Weekend Projects of a Geek: Rants of a Snake Charmer

XmlParser

This is a minimal XML parser that does what it is supposed to. The implementation is based on regular expressions. It is adapted from REX by Robert D. Camron.

Background

When Google Maps used to send the data objects needed by their AJAX framework in plain XML, I needed an XML parser to get location/directions data from the Google Maps server. In my earlier blog, I mentioned that PyS60 can seamlessly take modules from the desktop Python. But there are certain exceptions to that and the XML framework in Python happens to be one of them. I tried improting Python XML framework to PyS60 without any success and hence needed to find my own solution. As mentioned earlier, this XML Parser implementation is based on REX. I found REX when I was searching for the best approach to my solution. Robert Cameron has a set of regular expressions that can be used - very easily and effectively - to parse XML content. The following copyright notice and the license appear in the code.

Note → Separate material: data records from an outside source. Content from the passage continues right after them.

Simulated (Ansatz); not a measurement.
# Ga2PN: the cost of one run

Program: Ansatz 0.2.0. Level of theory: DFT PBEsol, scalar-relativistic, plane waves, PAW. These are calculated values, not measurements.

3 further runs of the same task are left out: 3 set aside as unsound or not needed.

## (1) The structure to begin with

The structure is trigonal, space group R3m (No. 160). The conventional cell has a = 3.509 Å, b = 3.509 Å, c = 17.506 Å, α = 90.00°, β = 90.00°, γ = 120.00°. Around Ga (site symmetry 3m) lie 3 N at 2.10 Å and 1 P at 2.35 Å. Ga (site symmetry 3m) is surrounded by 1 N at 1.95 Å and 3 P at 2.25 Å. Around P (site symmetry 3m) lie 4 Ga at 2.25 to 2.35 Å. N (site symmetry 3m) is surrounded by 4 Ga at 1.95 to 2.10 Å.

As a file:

# Robert D. Cameron "REX: XML Shallow Parsing with Regular Expressions",
# Technical Report TR 1998-17, School of Computing Science, Simon Fraser
# University, November, 1998.
# Copyright (c) 1998, Robert D. Cameron.
# The following code may be freely used and distributed provided that
# this copyright and citation notice remains intact and that modifications
# or additions are clearly identified.

The regular expressions for parsing the XML file are not modified in any way. Only the language in which the RE are implemented is changed to Python. The RE support is included in the PyS60 package.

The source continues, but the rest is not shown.